@Logan52 thank you for sharing that insight. That is similar to my experience as well. My mother was born in 1929, they lived on a creek bottom, hillside farm a mile down a creek that served as their road in and out of that holler.
She always told that while guarding the newly planted corn field from the chickens she decided that she was going to do more with her life than stay down that holler.
Later in life she inherited a piece of land from her mother's side of the family that had been in that family since 1803. She and my father bought an adjoining tract of family land at auction around the same time.
She was always proud of the land but at the same time she was very down on farming and didn't see it as viable, it was like she was conflicted about it.
We are only around 25 miles from Lexington, the second largest city in KY, however we are east if there which puts us straight in between the big city and the eastern KY mountain counties. It makes for a very strange local existence. We are stereotyped by each region as being like the other, although on our side of the county we are in the hills and much more like the mountain counties.
The people that live in the city and an increasing amount of people moving out int the county have a much different way of thinking than us rural people. Many of them come to small towns or out in the "country" to get away from the big city day to day, then they get upset that it's different.
There has always been a very deep urban/suburban vs rural divide.

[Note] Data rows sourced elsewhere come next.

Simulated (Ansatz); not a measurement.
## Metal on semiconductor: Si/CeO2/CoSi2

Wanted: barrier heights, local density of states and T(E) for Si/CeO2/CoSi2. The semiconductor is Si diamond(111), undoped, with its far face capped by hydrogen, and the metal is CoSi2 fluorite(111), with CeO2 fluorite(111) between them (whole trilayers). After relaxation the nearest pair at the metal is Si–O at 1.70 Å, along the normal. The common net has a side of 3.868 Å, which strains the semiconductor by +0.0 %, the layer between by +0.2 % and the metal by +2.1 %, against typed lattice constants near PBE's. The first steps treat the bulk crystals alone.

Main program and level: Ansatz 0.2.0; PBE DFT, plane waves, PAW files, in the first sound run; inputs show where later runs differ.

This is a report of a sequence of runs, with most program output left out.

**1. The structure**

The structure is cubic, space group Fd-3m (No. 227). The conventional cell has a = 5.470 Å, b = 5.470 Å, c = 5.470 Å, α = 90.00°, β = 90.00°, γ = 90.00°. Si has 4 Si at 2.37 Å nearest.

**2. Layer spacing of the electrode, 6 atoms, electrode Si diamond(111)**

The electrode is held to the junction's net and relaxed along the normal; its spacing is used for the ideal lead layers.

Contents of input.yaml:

There is so much unimaginable animosity from the town people against the rural that it's mind boggling.
Then we have the classist mindset that kinda goes back to my mother being conflicted, because she was so aware of all that.
The urban and suburban people hate the farmers, and are willing to believe all the propaganda from the anti ag crowd.
Lots of times we meet folks from all across the country and other countries that are much kinder and willing to hear our side of the agriculture story than the people in our own town.